Mr. Correa was rescued 12 hours later by the military, but he claimed that a coup attempt had been averted. Latin American leaders, on alert after Manuel Zelaya was ousted from the presidency of Honduras in his pajamas last summer, rushed to the Andean leader's defense.
Others doubt his claim of a coup but say the events of Sept. 30 equally underline threats to democracy in Ecuador. Correa, they say, is a president with too much consolidated power, so much that citizens feel street protests are the only viable way to try to resolve their disputes.
As Ecuador sorts out what really happened last month, Latin America is taking stock of where its democracy stands today. In some countries, it is robust. Although still vulnerable to strongman presidents, democracy has widely taken root across Latin America, the United Nations said in report this month.
The claim of a coup in Ecuador came just as Brazilians went to the polls to vote in a new leader, since it is time for the wildly popular Luiz Inácio Lula da Silva to step down. A quiet first round of voting heads into a runoff Oct. 31 between Mr. da Silva's handpicked successor, Dilma Rousseff, and centrist opposition challenger Jose Serra.

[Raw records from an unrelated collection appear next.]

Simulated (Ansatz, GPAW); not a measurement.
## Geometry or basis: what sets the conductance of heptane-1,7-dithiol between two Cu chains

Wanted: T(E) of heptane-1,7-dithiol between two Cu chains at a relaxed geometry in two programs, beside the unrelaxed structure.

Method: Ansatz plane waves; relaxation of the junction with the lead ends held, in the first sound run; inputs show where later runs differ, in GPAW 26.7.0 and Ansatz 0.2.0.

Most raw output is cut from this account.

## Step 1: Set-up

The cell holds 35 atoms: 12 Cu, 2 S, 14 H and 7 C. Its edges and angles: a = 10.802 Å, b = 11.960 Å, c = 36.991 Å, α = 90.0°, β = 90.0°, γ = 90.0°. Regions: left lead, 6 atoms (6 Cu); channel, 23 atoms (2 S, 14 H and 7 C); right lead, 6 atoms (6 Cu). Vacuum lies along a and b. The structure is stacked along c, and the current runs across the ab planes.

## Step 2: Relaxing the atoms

Some leaders inflate power
Brazil's voters and those across the region are showing a maturity in selecting leaders, demanding economic stability and responsible social inclusion, regardless of ideology. And yet in other countries around the region, leaders have inflated executive power at the expense of other institutions, reversing gains made in the past 20 years across the region.
"For the vast majority of cases, you have normal, pro-democratic politics," says Dexter Boniface, an expert on Latin America democracy at Rollins College in Winter Park, Fla. "And in some cases, you have this weakness of institutions, where the political party system is not well institutionalized.… You have these twin dynamics under way."
In many countries in Latin America, the transformation from military rule and dictatorship to democracy in the 1980s and '90s has sealed a democratic tradition. The expectation of free and fair elections and that the democratically elected leader finish his or her term is resounding across the region.
That is one reason – geopolitics aside – that there was such an international outcry when Mr. Zelaya, an ally of Venezuelan President Hugo Chávez, was jostled from his bed in the Honduran capital, Tegucigalpa, at gunpoint in June 2009 and forced into exile in neighboring Costa Rica.
Transformative elections
Two hundred years after much of Latin America won independence from Europe, elections across the region almost unanimously show how strong democracy stands today. Ongoing elections in Brazil, and earlier ones this spring in Colombia and last winter in Chile, revealed candidates – whether from the right or left or center – focused on macroeconomic stability and social inclusion for the poor.
In Colombia, voters selected the candidate of the ruling party of former President Álvaro Uribe. In Chile in December, voters selected an opposition candidate, the first time since the fall of Gen. Augusto Pinochet's authoritarian government that the left-leaning alliance was not the victor.
"These elections are showing that there has been a transformation," says Mauricio Cárdenas, director of the Latin American Initiative at the Brookings Institution in Washington and the former minister of Economic Development and Transportation in Colombia. "Voters are pushing the government on their basic priorities, [such as] macroeconomic stability and the need to strengthen social programs. This is happening at the right, left, and center. Society is a lot more mature now."
Warning signs remain, including the power that chiefs of staff have amassed over time. "One of the problems in the region is still the executive power on steroids in some places," says Peter DeShazo, the director of the Americas Program at the Center for Strategic and International Studies in Washington.
Most fingers point to Mr. Chávez. Despite losing ground in legislative elections to the opposition last month, he has been able to take control of the judiciary, clamp down on opposition media, and get rid of term limits.
Nicaragua's President Daniel Ortega has also been accused of manipulating the judiciary, rigging municipal elections, and controlling the legislature.
And in Ecuador, while foes are dubious about a coup attempt, they say that democracy has been damaged by Correa. "This is a result of the way democracy has been functioning in Ecuador. There are no checks and balances," says Ramiro Crespo, a political analyst in Ecuador. "People feel obligated to use force as a form of dialogue."
Discredited parties also a threat
Mr. DeShazo says that discredited political parties across the region are another threat to democracy, even in countries such as Peru, where there is a check on executive power. "They were not successful in reducing poverty and seen as oftentimes corrupt or as parties that were totally based on political gain and office-seeking. In so many different countries they collapsed," he says.
And not all threats to democracy are political in origin. In Mexico and parts of Central America, the growing problem of organized crime is taking its toll on the democratic process, with mayors and political candidates now figuring in the mounting death toll.
"For a long time, the drug war was not yet a problem for keeping the political regime intact," says Mr. Boniface. "But it has entered a stage into which it is threatening the freeness and openness of their elections."